Dear Recent High School Graduate:
I am sure a lot of people are saying to you, “I can’t believe you’re graduating! It seems like only yesterday you were a child just headed off to school!”
I am not one of these people. I fully believe that you are graduating. What I can’t believe is that I am the same person who knew you way back then. It seems like a lifetime ago – and, of course, it is.
It has been your lifetime.
You are either 18 or 19 years old or will be very soon. Graduation from high school is timed to approximately coincide with this age. The idea is that you have been give a basic foundation in which to enter adulthood and/or college.
Nothing else could be further from the truth. In truth, you will make a lot of mistakes and, if you are particularly stupid or stubborn, be doomed to repeat them for the rest of your life. If you have any horse sense, you will not repeat the majority of your mistakes but find new things to fuck up along the way. This is what your parents and teachers have prepared you for. Thank them and forgive them, then move on.
If you are going to college – congratulations! There are no downsides to going college. Try not to flunk out, but if you feel like you are wasting time at school, don’t stay there.
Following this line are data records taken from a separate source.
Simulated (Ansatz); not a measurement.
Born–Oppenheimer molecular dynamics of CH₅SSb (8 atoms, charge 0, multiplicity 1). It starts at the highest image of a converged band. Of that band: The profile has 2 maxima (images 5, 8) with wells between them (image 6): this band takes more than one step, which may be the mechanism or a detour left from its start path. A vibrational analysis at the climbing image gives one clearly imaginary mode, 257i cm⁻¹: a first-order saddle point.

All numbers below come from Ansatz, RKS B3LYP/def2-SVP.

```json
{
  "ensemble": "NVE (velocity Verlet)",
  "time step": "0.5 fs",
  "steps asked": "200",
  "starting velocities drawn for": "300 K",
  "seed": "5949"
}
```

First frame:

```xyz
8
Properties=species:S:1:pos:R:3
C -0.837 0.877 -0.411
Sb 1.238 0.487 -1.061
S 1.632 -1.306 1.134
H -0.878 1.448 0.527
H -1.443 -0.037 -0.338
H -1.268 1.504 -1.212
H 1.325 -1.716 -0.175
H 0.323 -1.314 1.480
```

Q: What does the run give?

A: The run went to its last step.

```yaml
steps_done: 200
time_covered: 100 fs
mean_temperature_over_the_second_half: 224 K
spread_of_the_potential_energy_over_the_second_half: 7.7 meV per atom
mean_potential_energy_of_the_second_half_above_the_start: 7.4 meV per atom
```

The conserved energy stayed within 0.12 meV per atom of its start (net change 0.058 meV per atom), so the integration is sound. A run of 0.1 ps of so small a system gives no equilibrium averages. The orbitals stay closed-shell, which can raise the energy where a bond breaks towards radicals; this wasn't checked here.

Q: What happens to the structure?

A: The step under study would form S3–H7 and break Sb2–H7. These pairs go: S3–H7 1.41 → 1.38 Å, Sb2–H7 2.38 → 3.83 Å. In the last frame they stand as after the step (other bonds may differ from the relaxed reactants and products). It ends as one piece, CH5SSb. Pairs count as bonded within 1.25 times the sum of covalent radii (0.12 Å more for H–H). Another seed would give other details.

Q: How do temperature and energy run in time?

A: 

If you are not going to college – congratulations! There are no downsides to not going to college. Try not to become a criminal or get arrested, but if you feel like you are wasting your time, start applying to colleges.
Now that you are a post-adolescent, you should not be wasting your time.
Lots of people are going to encourage you to think long-term and give you advice about being “successful.” They are not wrong. But… there is no manual for living life. There is only you and your experiences.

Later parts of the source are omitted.